Getting Started with Snowflake Table Schema Evolution

An Hands-On-Lab for beginners to configure and test schema evolution in Snowflake.

Published in

Snowflake Builders Blog: Data Engineers, App Developers, AI/ML, & Data Science

3 min readNov 28, 2023

Introduction

Ingestion and transformation pipelines are changing constantly and continuously. As you are adding data or your data providers enrich their offerings, the input file structure changes.
Pausing production data pipelines to alter objects is usually not an option as it may impact downstream consumers of the data.

In Snowflake, table structures can automatically adapt to new data and input formats, supporting actions like adding columns and removing NOT NULL constraints.

In this hands-on lab, we explore Table Schema Evolution using a banking dataset generated with FrostyGen, a configurable dummy data generator.

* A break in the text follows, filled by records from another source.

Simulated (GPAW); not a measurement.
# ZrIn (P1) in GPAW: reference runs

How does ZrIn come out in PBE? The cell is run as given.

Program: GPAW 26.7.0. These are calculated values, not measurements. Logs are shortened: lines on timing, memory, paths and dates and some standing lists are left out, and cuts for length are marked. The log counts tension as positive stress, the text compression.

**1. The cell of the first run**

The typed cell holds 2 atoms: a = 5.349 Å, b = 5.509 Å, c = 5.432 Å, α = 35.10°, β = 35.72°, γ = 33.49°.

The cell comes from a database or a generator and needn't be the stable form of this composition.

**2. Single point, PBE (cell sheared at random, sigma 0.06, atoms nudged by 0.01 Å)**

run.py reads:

First, we’ll load a csv containing 1000 records with 7 columns (transaction_id, transaction_amount, transaction_date, category, status, sender_id, receiver_id).
Once the first batch of records is in our table, we’ll spice things up by loading a new file with 2 extra columns: risk_score and payment_node.

Let’s see how the table schema adapts!

Getting Started

This hands-on lab is designed for beginners.

Step 0: Pre-Reqs

Snowflake Account: if you don’t have one yet, sign up for a free trial Snowflake account. Schema Evolution is available in all Snowflake’s editions.
Script Import: copy and paste hol_schema_table_evolution.sql from the GitHub Repository into your Snowsight Worksheet.
Guided Steps: the sql script will guide you over the next steps.

Step 0: (Optional) Snowflake Trial Signup

Step 1: Setup

Run SQL commands to create the following objects:

Database: HOL_DB
Schema: HOL_SCHEMA_EVOLUTION
Stage: BANK_TRANSACTION_FILE_STAGE
Virtual Warehouse: HOL_WH
File Format: HOL_BANK_TRANSACTION_CSV_FORMAT

Step 2: Data Preparation

Download the CSV files (bank_transaction_1.csv and bank_transaction_2.csv) from the GitHub repository.
Upload the files to the staging area (BANK_TRANSACTION_FILE_STAGE) either via the PUT command or Snowsight UI.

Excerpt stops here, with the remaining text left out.